Chronicles

Scoters
by: Mike Lushington  

        It is Wednesday, May 1, as I write this. Early this morning, I took a trip upriver as far as Macleod's Siding and then started my pattern of stops back down to home. I do this at this time of year for one simple reason; I am checking on the build-up of Black and Surf Scoters in the Restigouche Estuary. When I set out this morning, it was with the idea that I should be seeing large numbers , if our observations and predictions of past years were valid. They were, and I was not disappointed; there had to be 75 000 scoters in the Estuary from Point du Chene on the Quebec side, down past Escuminac Cove. They were concentrated in the wide but shallow stretch of the river from Point a la Garde across to the New Brunswick shore, but they were, in reality, everywhere realised, once again, that I was witnessing one of nature's grand spectacles, and one of its most underappreciated.

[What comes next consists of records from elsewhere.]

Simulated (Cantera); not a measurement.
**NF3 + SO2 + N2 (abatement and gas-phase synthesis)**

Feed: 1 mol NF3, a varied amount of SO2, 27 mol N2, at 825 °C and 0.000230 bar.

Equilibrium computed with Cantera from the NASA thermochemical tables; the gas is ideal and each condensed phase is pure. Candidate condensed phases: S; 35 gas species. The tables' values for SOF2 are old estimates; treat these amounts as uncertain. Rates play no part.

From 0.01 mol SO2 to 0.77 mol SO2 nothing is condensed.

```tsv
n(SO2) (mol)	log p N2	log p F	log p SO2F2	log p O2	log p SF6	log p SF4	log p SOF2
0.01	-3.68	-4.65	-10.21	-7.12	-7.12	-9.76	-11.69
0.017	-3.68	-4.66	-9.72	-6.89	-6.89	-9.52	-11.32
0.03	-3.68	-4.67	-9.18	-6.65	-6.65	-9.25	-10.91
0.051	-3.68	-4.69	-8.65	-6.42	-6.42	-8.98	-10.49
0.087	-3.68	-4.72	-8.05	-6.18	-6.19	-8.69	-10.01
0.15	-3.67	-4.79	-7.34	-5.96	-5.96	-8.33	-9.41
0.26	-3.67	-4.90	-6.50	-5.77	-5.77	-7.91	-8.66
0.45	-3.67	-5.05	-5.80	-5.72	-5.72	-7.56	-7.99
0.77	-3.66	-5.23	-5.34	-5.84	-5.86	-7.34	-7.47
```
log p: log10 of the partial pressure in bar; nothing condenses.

        I have been doing these systematic surveys for several years now and each spring I learn more - about the scoters, and about the whole river system. For example, while counting them, I have come to realise just how important the estuary is to many different species of birds (not to mention salmon, smelts, mussels, seals, and tens of other species which live and prosper here). I must have seen a hundred loons flying in as I counted scoters and I am forever seeing eiders, cormorants, mergansers, gannets, gulls and other duck species. The work we did a few years ago to have the estuary proclaimed as a Globally Significant Important Bird Area is borne out with greater clarity each year.

        It all comes to a simple fascination. I don't take the time to count these birds only for the scientific information we may gain about them, but simply because I am intrigued by them. These rather plump, unprepossessing little ducks survive all winter in the open ocean and then, with the coming of spring, fly to unknown parts of the Arctic to nest. On their way,. they stop by here for a couple of weeks. While here, they eat, they sing, they court, and they mate. And then, they disappear. While they are here, though, they provide us with an opportunity to observe one of the largest concentrations of their kind anywhere in the world. Their sheer numbers threaten to overwhelm me as I try to estimate just how many of them there are out there, and I am tempted, at times, simply to summarise my efforts by noting "a whole big pile of them".

        That I was even out there early this morning is testiment to my interest in them. I say this because Jim Clifford and I were in the woods back on the Road to Mount Carleton last night looking for owls - and I didn't get to bed until 2:30 this morning. Jim and I were indulging in another fascination, our mutually shared one with these birds of the night. It strikes me, as I write this, that there is a real clash with scale here; we counted ourselves successful and reasonably satisfied last night to have found seven owls, while this morning I have been dealing with 75 000 scoters! And yet and again, the fascination lies elsewhere. There is something wonderful about being out in the woods in the middle of the night and suddenly hearing an owl, there, in the dark, hunting, courting and surviving as its kind has for millions of years, far beyond our time of interest in them. We found three species last night; five of the birds were Barred Owls, including a pair which came to our taped calls with every intention of driving out an intruding pair of competitors. We also found a diminutive Saw-whet owl, a little creature hardly bigger than a robin, but one of the more ferocious predators of the nightime woods, and a Great-horned owl, one of the most aggressive and successful birds in the world.

        I found myself wondering about this scale. Why is a single owl such a thrilling encounter while the scoter intrigue seems to be based on numbers? I really don't know, but I suspect that scoters tell me something about the fecundity of the natural worlds, while owls embody the sense of individualism. Scoters are tough birds in a tough world, but in the end the species survives because of its numbers. Owls, on the other hand, are not plentiful; they must survive as individuals in a world which tends not to look kindly on predators. Whatever, though, the basis for my fascination, I know that I am so pleased to be a part of this same world, and to be able to watch and listen to it as I try to understand more about it at every opportunity.